When the crappie fishing didn’t pan out, Alan Thomas of Russellville and the writer saved the day by catching a mess of largemouth bass on Lake Dardanelle.

I have had an intense hankering for some crappie fillets lately, or maybe I've just had an intense hankering to catch some crappie. These yearnings reached critical mass the past couple of weeks as I heard story after story of people catching slab crappie around the state.

Mark Hedrick, co-host of Ray Tucker's Arkansas Outdoors, It's a Natural radio program on KABZ-FM, 103.7-FM, Little Rock, has caught some giants on Lake Maumelle fishing with Johnny Lewis and others.

One does not expect to catch a lot of crappie in February, but one can expect to catch big crappie if he can find them, Hedrick said. With water temperatures hovering around 50-55 degrees, crappie are hunkered around structure in depths of 22-29 feet. You have to count a light jig down to the proper depth and reel it as slow as cold molasses.

That's difficult in the best conditions, but even more so on the windy days that define mid-winter in Arkansas.

Similar reports have been coming in from other quarters, including Lake Dardanelle, one of my favorite haunts for all fishing, as well as for duck hunting. On a lark, I proposed such a trip to Alan Thomas, who was already a step ahead of me.

"I've got a bucket of minnows sitting in the front of my boat," Thomas said Wednesday. "I don't know where I'm going, but I'm going."

Thomas said he has the best success catching crappie during the winter around various bridges.

"Creek channels run under those bridges," Thomas said. "There's always current running through there. That funnels food through there and attracts baitfish, which attracts crappie. If we hit it right, we can load up."

Hitting it right would have been to fish Wednesday, when the weather was still and warm. However, reality dictates that one fishes when he can, not when he should. "Can" was Thursday, when a high-pressure front churned up a stiff, bitterly cold northwest wind.

I called Thomas as I drove toward Russellville. He was already on the water in his flatbottom Waco. He described the experience as "interesting."

His boat doesn't have a trolling motor, which makes it impossible to control and position a boat in the wind. My War Eagle has a trolling motor, but the boat is so light that an electric motor struggles to overcome strong wind.

"Do you think maybe it would be better on Lake Overcup?" I asked. "I've heard they've been slaying the crappie over there."

Thomas left Lake Dardanelle immediately and drove over to scout Overcup. He called and said it was a no-go.

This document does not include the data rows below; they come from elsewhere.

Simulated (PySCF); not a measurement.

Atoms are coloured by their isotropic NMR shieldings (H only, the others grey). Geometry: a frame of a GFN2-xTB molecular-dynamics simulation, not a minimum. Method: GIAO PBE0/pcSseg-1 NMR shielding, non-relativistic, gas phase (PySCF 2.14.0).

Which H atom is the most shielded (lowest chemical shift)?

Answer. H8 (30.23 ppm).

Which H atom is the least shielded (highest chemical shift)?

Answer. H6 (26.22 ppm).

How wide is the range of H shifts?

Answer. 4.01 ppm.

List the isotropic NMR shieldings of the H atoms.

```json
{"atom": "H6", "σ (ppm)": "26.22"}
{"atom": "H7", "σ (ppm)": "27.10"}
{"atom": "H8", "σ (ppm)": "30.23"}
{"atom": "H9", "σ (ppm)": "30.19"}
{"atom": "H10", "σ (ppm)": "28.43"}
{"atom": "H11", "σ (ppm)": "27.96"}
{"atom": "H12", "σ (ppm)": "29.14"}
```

"It's a bear out there today," he said.

We launched my boat on the north side of Lake Dardanelle in an area that provided nominal shelter from the wind. We intended to fish a strip pit where the water reaches a maximum depth of about 35 feet. It has a lot of brush and other natural cover in the 22- to 29-foot range. Even with the sun beating down on that bank, the water was 8.6 degrees.

It wasn't.

We worked the most productive section of the bank slowly, using the trolling motor to control a wind-assisted drift. I fished a live minnow under a bobber at about 22 feet, and Thomas tight-lined a minnow off the bottom. We didn't get a sniff, so we made the short run to a bridge at the mouth of Illinois Bayou.

My electronic graph showed voluminous clouds of baitfish, as well as what appeared to be strategically-placed brush piles on the bottom. The current blasted through the chute like a jet, making it impossible to keep the boat still and on station even on 4-power.

The other side of the channel showed even more bait on the graph, but we could not entice a fish to bite.

Defeated, we snaked through narrow canals to another strip pit at Shiloh Park, behind a tire shop. There was little wind there, and the water was clear. There was plenty of brush in the water, along with assorted stickups, chunks of metal and other stuff that might hold crappie.

By then I was pretty fed up with crappie fishing. I was content to manage the boat while Al fished, but then I got bored. I picked up a creek fishing rig that carried a Luck-E-Strike RC Freak crankbait. If nothing else, I at least could get in some precision casting practice.

I put on a show making circus casts under low limbs, between tight stickups and into other impossible, teacup-size spots. A strike encouraged me, and then I bounced the lure off the top of a brush pile. A 14-inch largemouth struck. It seemed to have exhausted all of its energy on the strike because it did not fight afterward.

With that, Al abandoned his crappie pole and picked up his own creek fishing rig. It had a broken-back Rapala crankbait, and it wasn't long before he caught a bass, too.

The mood lightened considerably, and we settled into the kind of conversations between strikes that we always seem to have, such as toilet tissue preferences.

"Charmin Red for me," Al said. "Two things I don't skimp on are gasoline and T.P. Buy cheap gas or cheap T.P., and you'll pay for it in the end, if you know what I mean."

There is no explanation for how these things come up. They just do.

It's the same kind of logic that makes guys bring bass rods on a crappie fishing trip. They saved the day.